We’ve gotten used to personal goals, career goals, financial goals and even fitness goals but now there are ‘property goals’. Why?
Out of reach?
Many Australians grew up in big houses on quarter acre blocks, but the reality is, that’s out of reach for many young families in today’s market and increasingly inner city living means more compact spaces.
Younger buyers want to live in locations that reflect their lifestyles but these are often in highly popular and very expensive suburbs. Add to this the new Australian Bureau of Statistics (ABS) figures showing the average first home buyer in Australia needs to save more than $700 per month for almost 11 years in order to afford a deposit in our major cities. Unsurprisingly news stories that young renters are giving up on ever buying a place are increasing.

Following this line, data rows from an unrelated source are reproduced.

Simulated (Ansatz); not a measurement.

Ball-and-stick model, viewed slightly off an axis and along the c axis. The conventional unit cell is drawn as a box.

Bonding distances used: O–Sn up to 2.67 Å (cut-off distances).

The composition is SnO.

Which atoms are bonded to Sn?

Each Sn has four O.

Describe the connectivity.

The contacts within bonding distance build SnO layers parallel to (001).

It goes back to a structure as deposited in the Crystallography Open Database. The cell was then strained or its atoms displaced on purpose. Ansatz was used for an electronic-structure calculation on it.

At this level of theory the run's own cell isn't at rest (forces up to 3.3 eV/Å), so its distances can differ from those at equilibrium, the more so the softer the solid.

Feeling that the home you really want in the place you want is out of reach is understandable, but it doesn’t have to be mission impossible. By setting clear, measurable, property goals, you can bridge the gap between a place you’d love to have and what you can afford. Here’s how…
Focus on your lifestyle reality
- Do you really have time to look after a huge garden at the weekend?
- How often do you hit the city nightlife?
- How many spare bedrooms do you actually need?
- Is a pool a must have or something you will use twice a year?
- Is an inner city apartment possible with the pets?
Getting real about what you need in terms of your lifestyle means you may drop some unrealistic property dreams.
Once you define what it makes sense to buy, then you can drill down to your short and long term property goals. Or to put that another way, what you need to do to financially to turn your wish list into bricks and mortar.
Find your unique approach
Pretty much all property goals are going to be majorly influenced by how much you have to spend and how long it’s going to take you to save the amount you need to get through the door. What is unique however, is how you get to that point.
You could consider looking further afield to get a foothold in the market and then plan to trade up once you build up equity and have higher paying salaries. Or you may decide to buy with friends or family, or buy a piece of land and save to build over time. If you know what you ultimately want to achieve property-wise you can be very creative in making it happen.
Thinking outside the square
Genevieve, a Sydney based single mother, realised 10 years ago when she got divorced that she couldn’t afford to buy the type of home she needed in her suburb of choice. “Everything was so far out of my budget, I had to rethink,” she says.
“I made the decision to buy an investment property in a small beachside town two hours south of the city and rent it out so the mortgage was covered. I knew the capital growth would be slower than in the city but it felt like a better choice than buying a pokey apartment in a suburb I didn’t like for us to live in.
Then we rented a great house in the area I couldn’t afford to buy in. In the end I actually doubled my money on the rural property and then had enough of a deposit to buy a bigger property this time on the Central Coast, where ultimately I’d like to live when the kids have left home and keep some horses.
It’s a long term plan, but I now own a home in a community that I want to be part of in the future, and in the meantime we have a great space which suits perfectly, now.”
Finally, your property goals will probably change over time as will the property market, so stay flexible. That suburb that doesn’t seem very appealing right now, may be your perfect neighbourhood five years from now.